## On different ways to take limits

One of the most fundamental notions in modern mathematics is the notion of limit. And to define limit of a sequence, the only structure needed is a Hausdorff topology (if we want the limit to be unique). One definition of the limit of a sequence is:

Definition 1 (Limit) Let ${\{x_n\}_{n\in {\mathbb N}}}$ be a sequence in a Hausdorff space. Then we say that the limit of the sequence is ${x}$ if for any open neighborhood ${U}$ of ${x}$ there is a finite set ${A\subset {\mathbb N}}$ such that ${x_n\in U}$ for all ${n\notin A}$.

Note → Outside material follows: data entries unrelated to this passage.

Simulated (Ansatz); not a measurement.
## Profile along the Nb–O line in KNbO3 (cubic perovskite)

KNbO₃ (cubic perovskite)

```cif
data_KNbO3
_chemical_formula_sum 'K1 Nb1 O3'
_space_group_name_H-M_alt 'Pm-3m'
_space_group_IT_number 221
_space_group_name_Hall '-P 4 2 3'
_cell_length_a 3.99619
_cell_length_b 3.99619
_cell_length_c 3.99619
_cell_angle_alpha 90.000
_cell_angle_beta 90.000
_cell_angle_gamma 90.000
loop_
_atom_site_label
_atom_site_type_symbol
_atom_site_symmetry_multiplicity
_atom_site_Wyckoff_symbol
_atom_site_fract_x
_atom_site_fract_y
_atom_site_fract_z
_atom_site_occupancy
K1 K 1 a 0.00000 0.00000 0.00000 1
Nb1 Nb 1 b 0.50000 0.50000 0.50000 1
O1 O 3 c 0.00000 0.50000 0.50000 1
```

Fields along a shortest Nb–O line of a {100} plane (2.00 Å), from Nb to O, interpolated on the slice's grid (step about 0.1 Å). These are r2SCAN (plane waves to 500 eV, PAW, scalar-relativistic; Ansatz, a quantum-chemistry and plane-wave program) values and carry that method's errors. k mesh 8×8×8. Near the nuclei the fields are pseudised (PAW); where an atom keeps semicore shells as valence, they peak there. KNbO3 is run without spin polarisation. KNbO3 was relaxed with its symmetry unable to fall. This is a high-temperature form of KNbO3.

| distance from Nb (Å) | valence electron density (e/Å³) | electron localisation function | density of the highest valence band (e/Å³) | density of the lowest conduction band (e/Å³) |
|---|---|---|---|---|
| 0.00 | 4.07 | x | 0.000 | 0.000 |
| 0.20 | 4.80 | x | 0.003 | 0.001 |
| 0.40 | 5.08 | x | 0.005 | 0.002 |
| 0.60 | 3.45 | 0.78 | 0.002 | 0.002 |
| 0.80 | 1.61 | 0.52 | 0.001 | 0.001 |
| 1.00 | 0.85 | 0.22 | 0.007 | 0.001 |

This may not be exactly the definition used most times, but is clearly equivalent. One issue that arises with the limit is that it may not exist, so any time one wants to say something about the limit of a sequence, one has to prove first that the limit exist. Several classical techniques are used to do this, for instance, if the it’s a sequence of real numbers, both ${\limsup}$ and ${\liminf}$ of the sequence are defined, and they coincide if and only if the sequence has a limit. Other crucial idea, for sequences in complete metric spaces, is that one can tell if a sequence is convergent by information only inside the sequence, namely the property of being a Cauchy sequence.

However, sometimes, having a limit as defined above is too much to ask a sequence to satisfy. One weaker statement that has, perhaps surprisingly, a lot of useful applications is to require that some subsequence converge. This is, of course, the case if the space is compact. Another way to weaken the notion of limit is to consider weaker topologies (with less open sets). This has been extensively used in applied functional analysis and in the study of differential equations.

We now turn our attention to sequences taking values in normed vector spaces (over ${{\mathbb C}}$). If ${\displaystyle\lim_{n\rightarrow \infty} x_n=x}$ then it is easy to conclude that ${\displaystyle\lim_{n\rightarrow \infty} \mathop{\mathbb E}_{k\in [n]} x_k=x}$, where ${\mathop{\mathbb E}_{k\in [n]}}$ is the expectation and in this case can be replaced by ${\frac1n\sum_{k=1}^n}$. If ${\{x_n\}}$ satisfies the second condition, we say that ${x}$ is the Cesàro limit of the sequence. A sequence can be Cesàro convergent without being convergent in the usual sense, for instance, ${x_n=(-1)^n}$ is clearly not convergent, but is convergent in the Cesàro sense to ${0}$. This idea of weaker limit is used for instance in Fourier Analysis. A perhaps more famous example is the Law of Large Numbers, which we can state as: Let ${X_1,X_2,...}$ be independent and equidistributed random variables on some probability space ${\Omega}$, with expectation ${m}$ and bounded variance. Then for almost all ${\omega\in \Omega}$ we have that ${X_n(\omega)}$ converges to ${m}$ in the Cesàro sense. This illustrates the fact that with Cesàro limits one can find some order in random (or chaotic) behavior in the long time run.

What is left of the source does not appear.